To mark this milestone, Delhi-based curator Mayank Mansingh Kaul is putting together a retrospective of their work in the coming months, “not exactly like a chronology, but to highlight recurring visual and material ideas that the brand has consistently returned to”, says Kaul.
Reflecting on their path, and that of the larger designer community, Abraham and Thakore are aware of how they situate themselves in the larger fashion landscape of India. “The designer industry is just a drop in the ocean. But it’s influential. Definitely much more influential than its size. Go to Chandni Chowk and you’ll find half the guys are copying Sabyasachi,” says Abraham. Their own black and white signature aesthetic is ubiquitous.
Their commentary on what the future holds for fashion in India is more positive than critical. “All these young designers are doing such interesting work. Look at all the Lovebirds and Doodlage and those two boys from NID working with resist dye, I can’t remember their names,” says Abraham. “Interestingly, they’re all turning to handloom,” notes Thakore. “And they are looking at a space which is not the wedding market. To me, that’s very interesting,” adds Abraham.

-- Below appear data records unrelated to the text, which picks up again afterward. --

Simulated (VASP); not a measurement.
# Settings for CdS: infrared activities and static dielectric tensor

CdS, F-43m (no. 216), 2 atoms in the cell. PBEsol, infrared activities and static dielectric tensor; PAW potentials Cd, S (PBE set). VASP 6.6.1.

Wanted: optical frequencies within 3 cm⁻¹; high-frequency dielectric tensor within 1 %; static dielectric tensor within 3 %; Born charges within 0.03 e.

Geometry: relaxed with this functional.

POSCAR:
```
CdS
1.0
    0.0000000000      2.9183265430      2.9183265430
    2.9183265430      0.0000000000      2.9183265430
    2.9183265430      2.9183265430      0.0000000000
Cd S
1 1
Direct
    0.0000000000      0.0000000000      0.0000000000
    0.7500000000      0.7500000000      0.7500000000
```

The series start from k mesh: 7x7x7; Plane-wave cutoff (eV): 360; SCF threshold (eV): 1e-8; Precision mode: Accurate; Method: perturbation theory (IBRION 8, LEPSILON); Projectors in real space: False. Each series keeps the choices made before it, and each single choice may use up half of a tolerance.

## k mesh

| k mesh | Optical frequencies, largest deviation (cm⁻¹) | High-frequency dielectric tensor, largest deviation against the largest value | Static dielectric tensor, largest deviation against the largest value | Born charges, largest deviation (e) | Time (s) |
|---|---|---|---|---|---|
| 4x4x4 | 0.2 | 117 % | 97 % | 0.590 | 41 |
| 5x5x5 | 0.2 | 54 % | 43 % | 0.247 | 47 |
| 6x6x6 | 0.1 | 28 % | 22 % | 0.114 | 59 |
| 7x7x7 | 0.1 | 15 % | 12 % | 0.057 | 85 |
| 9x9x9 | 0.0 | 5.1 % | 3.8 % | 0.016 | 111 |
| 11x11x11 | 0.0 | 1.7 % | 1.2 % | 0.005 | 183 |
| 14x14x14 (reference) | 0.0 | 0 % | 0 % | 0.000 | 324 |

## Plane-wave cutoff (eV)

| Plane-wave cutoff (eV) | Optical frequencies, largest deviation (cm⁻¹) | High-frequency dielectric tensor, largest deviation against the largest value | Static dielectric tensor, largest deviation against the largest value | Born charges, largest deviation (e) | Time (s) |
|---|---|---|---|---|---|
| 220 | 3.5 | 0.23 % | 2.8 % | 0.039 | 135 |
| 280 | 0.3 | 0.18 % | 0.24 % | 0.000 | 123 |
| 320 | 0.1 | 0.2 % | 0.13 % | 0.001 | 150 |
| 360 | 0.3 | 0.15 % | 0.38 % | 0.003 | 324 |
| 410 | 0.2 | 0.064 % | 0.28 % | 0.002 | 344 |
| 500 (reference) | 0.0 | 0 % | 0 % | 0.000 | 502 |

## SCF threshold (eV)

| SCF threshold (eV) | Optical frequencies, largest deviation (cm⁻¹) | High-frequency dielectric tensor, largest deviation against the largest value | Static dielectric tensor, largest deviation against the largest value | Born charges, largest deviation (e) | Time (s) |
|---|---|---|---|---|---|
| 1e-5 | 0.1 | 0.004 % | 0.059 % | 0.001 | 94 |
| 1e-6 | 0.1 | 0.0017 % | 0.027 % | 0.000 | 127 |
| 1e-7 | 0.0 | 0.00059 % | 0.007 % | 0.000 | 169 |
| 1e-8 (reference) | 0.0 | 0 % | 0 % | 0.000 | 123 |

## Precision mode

Today, with a string of established designers like Anavila Misra, Eká by Rina Singh, péro by Aneeth Arora, Rajesh Pratap Singh (the latter two are protégés of A&T), Indian fashion may have reached a critical mass with handloom, with muted, earthy colours, creating what might best be described as understated glamour. But to be the first to do it, before its value has been established, takes a single-minded stubbornness that Abraham and Thakore have shown in great measure. They don’t quite articulate it in words, but a sense of contentment comes through. The values that they founded their label in, protected and nurtured, are emerging strongly in the fabric of fashion in India.